An experienced marketing manager with more than 40 years of service in the public and private sectors has launched a private consultancy which he says seeks to revisit the concept of marketing as a business tool in order to enable business houses to utilize marketing to greater advantage.
Eric Whaul, who has held various marketing positions with the Demerara Tobacco Company, the Guyana National Newspapers Ltd and Singers told Stabroek Business in an interview earlier this week that some of the major companies in Guyana were guilty of not applying marketing effectively as a means of selling their goods and services. Whaul told Stabroek Business that some companies had grown accustomed to “sporadic initiatives” that sought to employ their marketing staff “only when they have a problem selling a product”. Whaul said he believed local businesses had a greater chance of commercial success if they understood that marketing “is not about fire-fighting. It is about the constant application of a tool that is integral to the day-to-day operation of a business enterprise.”

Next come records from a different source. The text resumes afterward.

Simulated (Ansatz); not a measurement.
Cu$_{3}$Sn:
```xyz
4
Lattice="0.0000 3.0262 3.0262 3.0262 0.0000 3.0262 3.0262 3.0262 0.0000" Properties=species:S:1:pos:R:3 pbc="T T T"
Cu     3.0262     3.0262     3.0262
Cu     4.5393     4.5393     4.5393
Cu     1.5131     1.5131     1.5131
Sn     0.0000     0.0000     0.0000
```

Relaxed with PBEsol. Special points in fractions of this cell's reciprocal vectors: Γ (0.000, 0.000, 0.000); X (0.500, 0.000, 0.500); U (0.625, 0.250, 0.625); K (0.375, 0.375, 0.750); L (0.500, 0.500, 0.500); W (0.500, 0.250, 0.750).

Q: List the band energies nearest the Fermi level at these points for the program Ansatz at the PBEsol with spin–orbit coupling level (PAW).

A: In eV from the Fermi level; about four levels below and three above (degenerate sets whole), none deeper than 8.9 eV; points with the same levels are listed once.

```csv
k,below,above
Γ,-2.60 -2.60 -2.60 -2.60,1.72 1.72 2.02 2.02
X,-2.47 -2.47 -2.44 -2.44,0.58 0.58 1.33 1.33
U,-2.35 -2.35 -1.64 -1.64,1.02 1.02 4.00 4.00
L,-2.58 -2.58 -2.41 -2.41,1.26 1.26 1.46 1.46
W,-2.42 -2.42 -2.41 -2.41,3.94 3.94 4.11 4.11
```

According to Whaul, the failure by some big local companies to locate their marketing personnel in positions of “real authority” with their organizations may well have to do with deficiencies at the level of the human resources departments of those companies. “They are the people who are responsible for recruitment. Whaul said part of the role of human resources functionaries was to ensure that recruitment took account of the needs of the organization. He said that in far too many cases there was tendency either to overlook the role that marketing plays or to place marketing close to the bottom of the scale of priorities.
Whaul told Stabroek Business that he believed marketing was linked not only to maximizing the sale of goods and services but also to ensuring that customer expectations were met. He said he believed this was particularly so in an consumer environment where there was a high degree of suspicion about the quality of some products available on the local market. “Where the perception exists that the quality of goods is questionable, marketing strategies aimed at selling those goods are unlikely to succeed since these are competing against strongly-held views though this does not always hold true since some consumers tend to make purchases based on price rather than quality,” Whaul said.
The former Singers marketing manager said he hopes to use his experience in the field to “create a new appreciation of the role that marketing plays in the business sector.”
Meanwhile, he said, there have been signs that some categories of business houses are beginning to become more aware of the need to market themselves. “This tendency is reflecting itself particularly among the commercial banks and other lending institutions. Banks are clearly becoming more aggressive in their marketing and are seeking to make themselves more attractive to the public,” he said.
Whaul’s new Company, Premium Services, seeks to offer its services to both the public and private sectors. “What we are seeking to do is to integrate marketing into business in a holistic way. We are, for example, seeking to help local businesses expand both their domestic and international markets. We have recruited a Chinese language specialist as part of our team because we have been following the trend of Chinese commercial expansion in the Caribbean,” Whaul said. “Apart from this we are looking at the business opportunities that are beginning to open up in South America and seeking to provide businesses seeking to take advantage of opportunities with the kind of marketing advice that could gain them access to those markets.”